“We went ahead and spent the time and money to get some land graded or we quit farming certain fields,” says Jack. “I was growing early narrow-row Group 4’s and some of the land didn’t fit into my scheme. I’m not saying growing dryland soybeans can’t work but at current prices it’s very difficult.”
Jack, who spoke at the Tri-State Soybean Forum in Dumas, Ark., still grows a few irrigated Group 4’s. However, his primary crop is early-planted Group 5’s.
“This year, my operation seemed to be the only one that was wet early,” said Jack, who farms near Belzoni, Miss. “We historically plant our soybeans before planting cotton and after corn.
“We irrigate out of fish ponds, wells and lakes. We use hard pipe and run water uphill and downhill. Not everything is perfect. We use basically every irrigation system including pivots, which we have 1,400 acres under. We have about the same acreage that we row water.”
Most of Jack’s crop is in a rotation. He grows corn and beans, corn and cotton, and rice and beans. People often ask why Jack grows corn on cotton land. The land, he says, isn’t that good as it’s “pretty heavy buckshot.”
As far as scheduling, Jack simply starts watering when it gets dry and doesn’t look back. “With pivots, my philosophy is to start early, go hard and hope they don’t break down. Pivots work wonderfully for the first 5 to 10 years. The next 10 to 15 years, pivots are a bit tougher with maintenance. My pivots are around 22 years old and they’re reasonably successful.”
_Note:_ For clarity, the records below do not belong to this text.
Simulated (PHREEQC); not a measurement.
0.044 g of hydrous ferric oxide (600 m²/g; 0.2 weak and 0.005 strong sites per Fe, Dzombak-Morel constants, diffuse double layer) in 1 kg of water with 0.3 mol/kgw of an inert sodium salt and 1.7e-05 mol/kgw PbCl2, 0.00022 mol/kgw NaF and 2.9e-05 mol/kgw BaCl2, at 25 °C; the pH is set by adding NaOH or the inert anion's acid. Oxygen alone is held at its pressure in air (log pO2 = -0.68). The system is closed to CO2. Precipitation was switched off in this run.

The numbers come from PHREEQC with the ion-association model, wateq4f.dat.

One thing that’s a bit of a trick with pivots is the way to deal with wheel tracking. Jack takes a rice levee plow, follows the track and plows a levee up. The pivots then walk on the levee and keep out of deep ruts.
“With all our pipe – hard or flexible – we try and get all our motors serviced at the same time so we’re ready to go early. We try to get our flexible pipe rolled out on a rainy day.”
The irrigation system Jack has set up is, in great measure, a necessity because of his labor force. “It’s hard to get anyone to work Saturdays. On Sunday mornings, I’m usually alone. So we try to start early in the week. If it looks like we might need water on the crop over the next week to 10 days, we start early. We’ve found in row watering that if we run water when it isn’t too dry, the water moves quicker and gets off quicker. That means we don’t over water. I think it’s better to run a little early then to wait a little late. Get the water on the field before the cracks are able to open too wide.”
Jack has a sign on his shop door that reads, “’Think, man, think.’ I always want to know where the crop will be 10 days down the road. Watch the forecasts. There’s a big difference in water needs at 75 degrees and at 100 degrees.”
For the last two years, Jack has used some large, ‘H’ valves that he had made. “What we do is divide certain fields into thirds. We run one line of flexible pipe all the way down and lay it on the ground. Then we run another line in front of it about two-thirds of the way down the field. We then use a big ‘H’ valve in the back line and front line. The ‘H’ valve allows us to put water in three spots without ever opening or closing a gate.”
By going with this system, Jack has been able to take out two or three people out of his watering crew.
“I don’t know if the system is any cheaper. But by the end of the summer when things are wild – someone is trying to harvest corn, someone is involved in something else, the football season starts and my irrigation crew goes back to school – the beans still need to be watered and I’m left by myself. This lets me water the beans myself because there’s a pin in the valve. By using that, I can move water to another row.”
It does cost a little more. How much more? It’s really simple, says Jack, if you’ve got a field where the pipe cost $5 an acre, you’ll need to raise that to about $10 per acre. Plus you have to pay for the valve, which can be constructed out of steel or plastic. Jack’s are aluminum so they’re easier to move.
“The big thing about irrigation is management. The worst thing I ever heard someone say regarding this is, ‘Man, I don’t want to worry about watering these cheap soybeans.’ Well, if you’re not thinking about watering soybeans in July, you probably shouldn’t have planted and started watering them at all. If you’re going to water beans, you should start planning early – get everything laid out and dug. Once that’s done, you can hope you never have to run the system. But even with an extremely wet year, I still ended up irrigating everything at least once.”